Loading is conventional back-door 35mm, nothing clever, which is welcome given how particular the rest of the system can be. The weight and the finish are the reason to want one, and the electronics are the reason to be careful. These bodies are heavy and beautifully made, and they are harder to service than a contemporary Nikon or Pentax because few technicians know the QBM platform anymore. A Spotmatic you can get fixed almost anywhere. An SL350 you box up and mail, then wait.

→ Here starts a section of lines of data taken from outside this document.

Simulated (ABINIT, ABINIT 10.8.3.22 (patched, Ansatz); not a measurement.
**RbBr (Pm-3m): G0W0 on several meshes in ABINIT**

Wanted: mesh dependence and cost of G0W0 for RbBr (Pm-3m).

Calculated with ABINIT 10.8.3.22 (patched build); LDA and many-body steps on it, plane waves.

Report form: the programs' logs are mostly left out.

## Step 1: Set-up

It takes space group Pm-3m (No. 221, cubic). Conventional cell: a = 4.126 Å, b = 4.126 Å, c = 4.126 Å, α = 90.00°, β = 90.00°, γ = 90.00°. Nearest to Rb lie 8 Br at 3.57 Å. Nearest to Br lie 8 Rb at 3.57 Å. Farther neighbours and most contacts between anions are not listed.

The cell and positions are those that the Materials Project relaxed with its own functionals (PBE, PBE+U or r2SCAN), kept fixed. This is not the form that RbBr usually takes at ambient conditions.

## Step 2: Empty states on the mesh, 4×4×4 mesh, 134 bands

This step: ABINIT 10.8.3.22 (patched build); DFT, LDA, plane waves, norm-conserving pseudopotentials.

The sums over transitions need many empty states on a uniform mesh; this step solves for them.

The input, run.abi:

It occupies an odd corner of the used market now. People do not line it up against the obvious Japanese workhorses. They buy it because they already own QBM Zeiss glass and need a body to mount it on, or because they want a Rollei that aimed at the German precision SLR ideal. The run was brief, so clean bodies are uncommon and ones with a working meter are scarce. A recently serviced example is a genuinely lovely thing to shoot. An untouched one out of a drawer should be treated as a meterless body until proven otherwise. The lenses, though, are worth the trouble on their own.
How the app handles this body
- Metering: Take an incident or spot reading in the app and place your shadows on a chosen zone, then dial that exposure in. On a body with no meter, or one whose cell has drifted with age, the app is the meter you trust.
- Flash sync: Focal-plane shutter, so flash sync tops out around 1/60. Above that the app's exposure pairs still hold for available-light work.